I hope that when you’re lying there, trying to get to sleep, you think of me. I hope that sometimes you go through all the old pictures & notes, just to get a laugh out of them. I hope you think about the future, hoping I’m somewhere in there. I hope you pick up your phone, your eyes fixed on my name in your conacts, fighting yourself to talk to me. I hope sometimes you get really sad & think of all the ways you could win me back. I hope I still possess your heart, in an iron grasp that won’t give.
I hope it’s the same for you as it is for me. Then I won’t feel as crazy.
I’m feeling pretty lonely right about now.

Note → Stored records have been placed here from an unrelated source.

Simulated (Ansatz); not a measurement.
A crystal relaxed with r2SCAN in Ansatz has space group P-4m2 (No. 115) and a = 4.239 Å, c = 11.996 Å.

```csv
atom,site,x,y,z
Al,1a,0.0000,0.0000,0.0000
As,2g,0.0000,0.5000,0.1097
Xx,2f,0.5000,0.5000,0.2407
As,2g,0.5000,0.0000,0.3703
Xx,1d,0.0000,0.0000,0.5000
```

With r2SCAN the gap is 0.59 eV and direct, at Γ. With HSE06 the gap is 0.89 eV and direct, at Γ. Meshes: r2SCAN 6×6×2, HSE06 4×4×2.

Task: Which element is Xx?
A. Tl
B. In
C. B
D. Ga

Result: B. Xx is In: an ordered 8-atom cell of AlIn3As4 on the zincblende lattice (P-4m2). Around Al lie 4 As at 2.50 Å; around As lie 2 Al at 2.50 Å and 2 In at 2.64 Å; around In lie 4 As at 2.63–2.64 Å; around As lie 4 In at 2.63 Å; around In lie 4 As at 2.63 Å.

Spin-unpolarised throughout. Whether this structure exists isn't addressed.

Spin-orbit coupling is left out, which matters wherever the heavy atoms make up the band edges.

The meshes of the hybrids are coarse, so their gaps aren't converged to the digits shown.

I texted my ex hours ago to try to repair our friendship, which was longer than our relationship, and he didn’t text me back. I’m thinking a lot about all the people who don’t want me jumping into anything right now, which I am not. Is it a crime to hang out with someone & have fun? I’m over thinking what I want in the forseeable future, knowing I’m happy with what is going on right now but scared that it might get too serious from one day to the next. Nobody in this house ever even talks to me. Social networking is no comfort. I’ve run out of books in my house to read. I want an ice cream sundae. I want to smoke a cigarette. Everyone is a douchebag & the sun is gone.
I apologize for bitching. I just have to vent sometimes.